Lili was clear and warm and funny. And she has lived this. She has family that has self-deported. She has cousins raising their children in Mexico while their US-citizen husbands shuttle back and forth. She is not speaking in theory. She is speaking from her real life.
The Immediate Goal
Lili told us her goal is very basic. She wakes up every morning thinking about whether people in her community can get to school, to work, and to worship, and then home again safely. Everything she taught us was in service of that goal.
She has watched the tactics shift over the past year in Columbus. What used to be one or two ICE incidents per month is now five, six, or seven incidents per day. Border Patrol agents and ICE are showing up at gas stations, at apartment complexes, at small businesses, at courts when people show up for hearings, and at schools as parents drop off their children. The pattern keeps changing. We have to keep up.
“My goal is very basic. Can people get to school, to work, and to worship, and then home again safely. That is what we are doing.”
Lili Baiman, Defend & Recruit
What We Do: Before, During, and After
Lili broke it down into three phases.
Before a detention. Educate impacted communities and citizens on their rights. Pass out know-your-rights cards. Build trust at the neighborhood level so that when something happens, people know who to call.

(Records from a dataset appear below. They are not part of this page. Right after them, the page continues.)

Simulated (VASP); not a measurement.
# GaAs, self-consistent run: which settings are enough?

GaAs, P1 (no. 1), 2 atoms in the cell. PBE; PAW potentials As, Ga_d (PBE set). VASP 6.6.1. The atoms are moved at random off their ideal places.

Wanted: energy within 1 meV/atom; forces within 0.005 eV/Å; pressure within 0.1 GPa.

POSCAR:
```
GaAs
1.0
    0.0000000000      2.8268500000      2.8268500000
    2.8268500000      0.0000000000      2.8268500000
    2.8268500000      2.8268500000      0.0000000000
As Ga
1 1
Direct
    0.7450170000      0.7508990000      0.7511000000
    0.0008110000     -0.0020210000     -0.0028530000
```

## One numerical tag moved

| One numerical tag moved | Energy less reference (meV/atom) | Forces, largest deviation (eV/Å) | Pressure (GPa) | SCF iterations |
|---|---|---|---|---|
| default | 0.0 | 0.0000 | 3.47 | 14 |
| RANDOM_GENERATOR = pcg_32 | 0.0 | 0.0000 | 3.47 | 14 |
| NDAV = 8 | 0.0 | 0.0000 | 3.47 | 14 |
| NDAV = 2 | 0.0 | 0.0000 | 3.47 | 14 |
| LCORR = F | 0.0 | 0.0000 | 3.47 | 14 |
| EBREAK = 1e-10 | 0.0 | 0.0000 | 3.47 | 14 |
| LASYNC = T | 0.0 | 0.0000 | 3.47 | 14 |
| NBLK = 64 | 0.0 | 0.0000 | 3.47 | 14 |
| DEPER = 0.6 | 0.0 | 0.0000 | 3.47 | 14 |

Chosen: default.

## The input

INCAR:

During a detention. Show up. Document. Deter. We are not there to physically stop ICE from taking someone. That is not safe for the person being detained, and it is not safe for us. We are there to make sure their rights are not violated, to record what happens, to get more people to the scene so ICE leaves the neighborhood faster, and to warn anyone else in the area to get to safety.
After a detention. Support the family with legal help, financial help, and what Lili emphasized most: emotional support. Hold federal agents legally accountable through the documentation we gathered. Connect families with the Florida hotline and with the National Lawyers Guild. The after-part is where a lot of organizations drop off, and where families need the most help.
Your Three Rights
Lili reminded us that what we are doing is defending three rights guaranteed by the Constitution.
First Amendment. You have the right to record law enforcement in public. In Florida, you have to stand at least 25 feet away. That is a stricter rule than most states. You can still get good footage at 25 feet, and our phones zoom in very well.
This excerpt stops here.